Many of Hillary’s close friends and aides rolled their eyes at McCaskill’s sudden love for the early front-runner for the 2016 Democratic presidential nomination—McCaskill was so enthusiastic about letting everyone know her choice that she reendorsed Hillary in June after her initial statement, reported by the
St. Louis Beacon
, didn’t get much national attention. Hillary seemed willing to have one more person on the bandwagon—not having to deal with the same obstacles she faced in 2008—but she was also busy tending to the folks who had been on it for years.

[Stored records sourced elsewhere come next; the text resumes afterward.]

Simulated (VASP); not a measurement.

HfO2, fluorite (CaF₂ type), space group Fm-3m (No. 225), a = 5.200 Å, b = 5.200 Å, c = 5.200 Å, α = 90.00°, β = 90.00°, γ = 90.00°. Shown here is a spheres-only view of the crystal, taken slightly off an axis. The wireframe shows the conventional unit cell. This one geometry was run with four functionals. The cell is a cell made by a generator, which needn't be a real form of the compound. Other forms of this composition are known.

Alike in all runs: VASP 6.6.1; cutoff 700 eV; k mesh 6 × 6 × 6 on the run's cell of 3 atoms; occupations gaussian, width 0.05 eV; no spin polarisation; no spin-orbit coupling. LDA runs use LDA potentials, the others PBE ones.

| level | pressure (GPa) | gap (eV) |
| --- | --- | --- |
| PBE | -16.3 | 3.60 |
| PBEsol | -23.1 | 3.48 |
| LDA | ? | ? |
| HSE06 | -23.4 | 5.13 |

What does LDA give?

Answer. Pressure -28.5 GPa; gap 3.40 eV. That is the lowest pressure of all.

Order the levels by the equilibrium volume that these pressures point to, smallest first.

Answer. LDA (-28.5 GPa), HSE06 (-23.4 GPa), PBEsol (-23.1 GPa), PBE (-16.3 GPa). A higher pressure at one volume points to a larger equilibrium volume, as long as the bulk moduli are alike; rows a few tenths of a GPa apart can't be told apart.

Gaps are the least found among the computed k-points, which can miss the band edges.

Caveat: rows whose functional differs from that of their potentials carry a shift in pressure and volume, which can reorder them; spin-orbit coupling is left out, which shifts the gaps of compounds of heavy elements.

By the time McCaskill and Bill appeared together at CGI, Hillary was scheduling one-on-one sessions in Washington and New York with an elite set of her political supporters, including members of Congress and big-time donors. These breakfasts and dinners were not explicitly political, but the men and women who found themselves sitting across the table from Hillary had no illusions about what amounted to the reacquaintance phase of the political courtship ritual.

“She talked about how she was very specifically not being political this year,” said one of the people who met with Hillary early in 2013. “That she was focused on giving speeches, being involved with CGI, writing her book, catching up with her family, relaxing, and that she would turn to politics, you know, speaking at Jefferson-Jackson dinners and doing the things that were more overtly political during 2014.

“I came away with the sense that she was probably, not definitely, going to run for president,” the person said. “The whole conversation just led me to believe that she is going to go through a deliberative process and a deliberate process that will get her increasingly engaged politically, and I got the sense that she would be in a position to be able to pull the trigger if she decided to.”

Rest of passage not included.